UK Budget 29 October 2018: Overview
Despite the Chancellor’s best efforts to avoid this late October Budget being tainted by its association with Halloween, the first Monday Budget since 1962 seems set to be seen as the “phantom” Budget if the UK’s negotiations with the EU fail to bear fruit.
The Chancellor has candidly admitted that a no-deal Brexit would require a new Budget that “set out a different strategy for the future”. The admission - that some will no doubt dismiss, not inappropriately at this time of year, as part of Project Fear - compounded by the very real uncertainties surrounding the Brexit negotiations, means that the Budget may well be a temporary indication of the Government’s fiscal planning for 2019 and beyond.
In terms of immediate measures, there was the announcement of extra money for housing, transport, education and infrastructure projects, such as road building and pot hole repairs - perhaps the Chancellor is hoping to ensure it is not too bumpy a road to Brexit! The wider issue of Governmental Department budgets, and whether austerity is really at an end, will have to wait until the Spending Review in 2019 once the final Brexit deal - if there is one - is known. However, fears over major tax rises in the near future to pay for any fiscal loosening foisted on the Chancellor by No. 10 appear to have receded due to the better than expected Office for Budget Responsibility figures. In fact, the Chancellor was able to announce that the Conservative pledge to increase the personal allowance to £12,500 and the higher rate threshold to £50,000 would be met a year early in 2019.

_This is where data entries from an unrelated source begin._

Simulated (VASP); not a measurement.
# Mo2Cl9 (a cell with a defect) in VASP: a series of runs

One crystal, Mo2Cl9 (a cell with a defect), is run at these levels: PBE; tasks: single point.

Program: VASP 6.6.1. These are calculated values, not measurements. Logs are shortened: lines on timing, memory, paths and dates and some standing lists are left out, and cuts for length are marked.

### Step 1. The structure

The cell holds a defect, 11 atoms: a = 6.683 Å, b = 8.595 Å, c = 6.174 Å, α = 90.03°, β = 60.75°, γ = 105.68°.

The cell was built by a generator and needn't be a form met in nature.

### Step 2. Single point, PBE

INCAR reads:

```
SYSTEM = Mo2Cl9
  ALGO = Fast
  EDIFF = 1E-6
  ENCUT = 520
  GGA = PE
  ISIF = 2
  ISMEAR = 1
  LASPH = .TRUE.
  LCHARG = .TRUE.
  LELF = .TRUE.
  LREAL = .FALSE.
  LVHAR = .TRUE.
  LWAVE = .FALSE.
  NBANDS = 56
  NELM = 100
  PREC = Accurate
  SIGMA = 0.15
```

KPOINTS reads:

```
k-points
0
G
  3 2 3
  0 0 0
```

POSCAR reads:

Probably the most eye-catching tax measure - though one likely to affect very few businesses in practice - was the announcement that the UK would go it alone with the introduction of a digital services tax. The “painfully slow” process at the international level meant that the UK would introduce the new levy from 2020 following consultation on the detail. A number of other measures also tackle the challenges presented by multinational businesses operating in the UK, a constant theme for this Chancellor. More broadly, there were a range of announcements on capital allowances, including a temporary increase in the annual investment allowance to £1m to stimulate business investment in the economy.
Tax raising measures were mostly limited to environmental tax measures and the usual plethora of anti-avoidance and anti-evasion measures, without which no Budget would be complete and which are projected to raise £2bn over 5 years.
Ultimately, however, this was a Budget overshadowed by the spectre of Brexit. The Chancellor has made it abundantly clear that he regards it as essential that the UK avoids the nightmare of a no-deal Brexit and his predictions for the public finances are highly dependent on a smooth transition. In the meantime, this potentially “phantom” Budget holds out the prospect of better times ahead should the UK avoid being haunted by a disorderly Brexit in the years to come.
UK Budget 29 October 2018: Tax
Please click here for full coverage of Simmons & Simmons' expert commentary on those tax aspects of the 2018 UK Budget, released on 29 October 2018, which are of particular interest to the business community.
Some real estate specific measures are set out below:
Taxing gains by non-residents from UK residential and non-residential property
The Government has confirmed it will be implementing previously announced proposals to bring non-UK residents into the charge to UK tax on gains from direct, and certain indirect, disposals of UK immovable property - whether residential and non-residential - from 06 April 2019. The announcements accompanying the Budget add nothing significant to the detailed proposals published in July this year, except to confirm that funds, other than partnerships, which meet the definitions of a “collective investment scheme” or an “Alternative Investment Fund” under applicable regulatory definitions will be treated as companies for capital gains purposes. Detailed further rules specific to funds have been developed by the Government in consultation with stakeholders since July, but not yet published. The outcome of this exercise is expected to be made public on 07 November 2018.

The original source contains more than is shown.